DISTRUST WILL CONTINUE TO SPREAD
No denying it. Fukushima has changed the ground rules for the wonderful world of electricity. Forever.
There may be some who studiously deny the importance of the implosion of the Daiichi nuclear plant to the north of Tokyo. Manifestly, few died – immediately. Undeniable, but in realpolitik terms, an irrelevance. Nothing can alter the impact of the weeks of incessant TV pictures, all emphasising the dangers of nuclear power, is having on public opinion throughout the OECD.
Yes, I know that now all-too familiar phrase ‘nuclear meltdown’ is just a technical term, that really should bear little relation to the perception of Armageddon caused. But that is simply no longer relevant.
It is already plain there are approaching one quarter of a million people who face the prospect of never being able to return to their homes. The fact is none of these homes were in some third world backwater. Rather these people live – more accurately lived – within easy travelling distance of one of the world’s most important cities.
They are citizens of one of the most sophisticated and prosperous countries in the world. Always billed as ‘too big to fail’, nonetheless one of Japan’s largest companies, TEPCO, has lost 80% of its stock value: this alone affects millions of people’s savings. Millions more in Japan are understandably anxious about the possible impact of what will for some time be an uncertain exposure of their children to radiation. And many others, well beyond Japan, are worried about the total disruption caused to their job prospects.

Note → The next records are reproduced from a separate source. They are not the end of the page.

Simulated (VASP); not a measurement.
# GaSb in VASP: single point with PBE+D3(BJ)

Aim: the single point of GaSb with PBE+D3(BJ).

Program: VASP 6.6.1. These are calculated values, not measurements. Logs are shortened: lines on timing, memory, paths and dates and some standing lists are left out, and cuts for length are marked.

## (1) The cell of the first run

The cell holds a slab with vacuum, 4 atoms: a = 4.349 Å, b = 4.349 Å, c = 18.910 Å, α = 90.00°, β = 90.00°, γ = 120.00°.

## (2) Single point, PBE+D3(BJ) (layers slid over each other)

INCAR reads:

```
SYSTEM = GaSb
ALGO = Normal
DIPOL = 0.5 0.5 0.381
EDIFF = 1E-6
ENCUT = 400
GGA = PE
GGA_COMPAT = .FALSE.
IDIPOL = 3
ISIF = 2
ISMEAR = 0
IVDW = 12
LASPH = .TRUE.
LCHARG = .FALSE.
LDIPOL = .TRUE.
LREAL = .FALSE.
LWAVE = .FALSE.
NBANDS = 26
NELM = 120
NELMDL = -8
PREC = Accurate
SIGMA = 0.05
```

An entire articulate country, traumatised by memories of radiation in Hiroshima and Nagasaki, now does not trust nuclear power. That distrust has spread, is spreading and will continue to spread. Witness what has already happened in Germany, in Switzerland.
CAST IRON COMMITMENT
Remember the 2003 UK Energy White Paper? That was the first such policy paper issued by any government for over 30 years one. It was launched in the House of Commons by the then secretary of state, Patricia Hewitt, with this cast-iron commitment: “We are not going to build a new generation of nuclear power stations” describing any such power stations as “foolish”. That was the much reported sound-bite at the time.
She went on later to explain why she felt such a policy to be “foolish”. It wasn’t just that building new nukes distracted from other more cost-effective options. It wasn’t just because nobody had any idea then, any more than they do today, what to do with nuclear waste. And it wasn’t that she thought those in Britain likely to blow up.
The reason for her rejecting the option as a “foolish” one was very simple. It was she was concerned that she would be placing too much political credibility in an option that was only ever as strong as its’ weakest link. She was concerned an accident half a world away could overnight denude any such programme of political credibility.
At the time, the worries might have been about a possible problem in Central or South America, in eastern Europe or in the former Soviet Union. It never occurred to any body that what is now deemed the Black Swan – the wholly unexpected event that alters everything – would emerge from one of the world’s most technologically advanced countries.
Subsequently that 2003 Energy White Paper was superseded within four years by one that made new nuclear its’ centrepiece. This was much to the chagrin of those who had fought hard to create the new thinking behind the 2003 publication. I gather that for some years there has been an unofficial dining club meeting in London clubland, called Friends of the 2003 White Paper. My bet is, shortly everybody will want to join that club. Hope the dining table is big enough.
BETTING ON THE OUTCOME
After the budget we have finally got our carbon floor price. Just as the government pledged would happen, in its much trumpeted Coalition Agreement signed a year ago. Or rather, we will have one in 2013. The new “floor price” is going to begin, according to George Osborne’s Budget speech, at “around £16’.
So what is the current traded price of carbon under the European emissions trading scheme (EU:ETS)? Around €19 per tonne of CO2 is the answer. What does that translate at, with existing exchange rates? Er, just over £16. So, as we stand, in a couple of years time, the impact upon UK electricity prices will be? And the answer looks like a big fat zero.
But wait. The Treasury has also published an accompanying tome, explaining how this much trumpeted mechanism will work. In that tome is some very small print. This blandly states that the starting ‘floor’ is to be £4.94 per tonne, in the form of a ‘tax’ levied by removing the exemption on upstream fossil fuel production under the Climate Change Levy (CCL). I suspect therefore we must add this mysterious £4.94 to the current EU ETS price, to get what the real carbon price is likely to be in 2013. Which adds up to approaching £21 per tonne.
Three results: it raises approaching a £1bn a year for the Treasury. It gives the ‘legacy’ nuclear power generator, Electricite de France, a £billion plus windfall on electricity sales. But above all it creates an artificial difference of almost £5 per tonne, between UK and continental electricity trading prices. Raising an interesting question on how imports and exports via interconnectors are going to work.
One outcome you can bet on. Developers will be rushing build new gas plant in the Netherlands, in order to sell into the UK via the Britned interconnector at a substantially better price than building and bidding in the UK. See if I am not right.
To sum up Fukushima, the Financial Times published an 18th Century aphorism. I commend it to you:
“And who would run, that’s moderately wise,
A certain danger for a doubtful prize?”